Birthplace of the İnegöl köfte                       Population: 240,000

Market day: Thursday

Midway between Bursa and Eskişehir, the furniture-making centre of İnegöl is best known for the eponymous köfte, meatballs made from a mixture of lamb and veal spiced up with a little ground onion. You can try them at the Beşler İnegöl Köftecisı, founded in 1893 by a Bulgarian immigrant named Mustafa Efendi whose story is detailed in the excellent Kent Müzesi (City Museum). Look out too for an outsize sculpture of a hand holding up a meatball on a fork on the outskirts of town.Inegol3

Around town

At first sight İnegöl doesn’t look too promising, especially when you spot the austere modern mosque looking more like a fire station that forms its centrepiece. The trick is to head straight for the Ishak Paşa Cami whereupon all the dull modernity gives way to history.

Founded in 1465, the mosque is a fine example of early Ottoman brick architecture and retains its medrese (theological school) which still dishes up religious education today. Internally it has a transversal “narthex” in front of the more familiar prayer area rather like the the other early Ottoman mosques of Bursa. The walls are decorated with fine examples of calligraphic art.

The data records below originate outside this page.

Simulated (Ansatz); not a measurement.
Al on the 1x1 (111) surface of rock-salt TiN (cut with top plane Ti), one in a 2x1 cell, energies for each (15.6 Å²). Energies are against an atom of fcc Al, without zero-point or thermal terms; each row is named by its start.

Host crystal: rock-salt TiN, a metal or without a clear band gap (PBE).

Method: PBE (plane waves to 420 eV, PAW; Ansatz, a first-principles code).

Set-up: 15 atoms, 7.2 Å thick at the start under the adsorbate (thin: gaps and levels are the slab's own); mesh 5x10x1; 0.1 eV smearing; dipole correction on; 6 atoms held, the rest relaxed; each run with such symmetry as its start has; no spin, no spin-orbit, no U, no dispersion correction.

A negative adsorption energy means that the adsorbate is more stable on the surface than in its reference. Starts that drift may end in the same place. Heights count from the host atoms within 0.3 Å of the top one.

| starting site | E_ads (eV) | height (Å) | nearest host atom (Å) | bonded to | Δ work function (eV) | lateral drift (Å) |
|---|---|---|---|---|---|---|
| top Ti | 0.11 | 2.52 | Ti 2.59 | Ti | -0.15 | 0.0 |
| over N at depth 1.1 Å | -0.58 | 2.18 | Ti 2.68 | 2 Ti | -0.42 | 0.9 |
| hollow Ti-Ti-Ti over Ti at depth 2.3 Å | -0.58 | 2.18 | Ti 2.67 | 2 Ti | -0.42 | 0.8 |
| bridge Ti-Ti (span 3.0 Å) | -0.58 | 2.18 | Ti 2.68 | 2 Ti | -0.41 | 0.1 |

The mosque sits right beside a shady tea garden adorned with odd traces of the ancient past including a giant pot that probably once served as a burial urn. On one side the Yıldırım Cami presses right up against it. Although this dates back to 1402 it was much remodelled in the 19th century and now boasts a rather pretty turquoise and white interior and wooden columns supporting the dome.

On another side a wooden clocktower dating back to the 1940s stands guard over the entrance to a restored Kapalı Çarşı (Covered Bazaar) which now sells only fabrics and wool (there must still be a lot of keen knitters in İnegöl). The Besler İnegöl Köftecisi is right beside the bazaar.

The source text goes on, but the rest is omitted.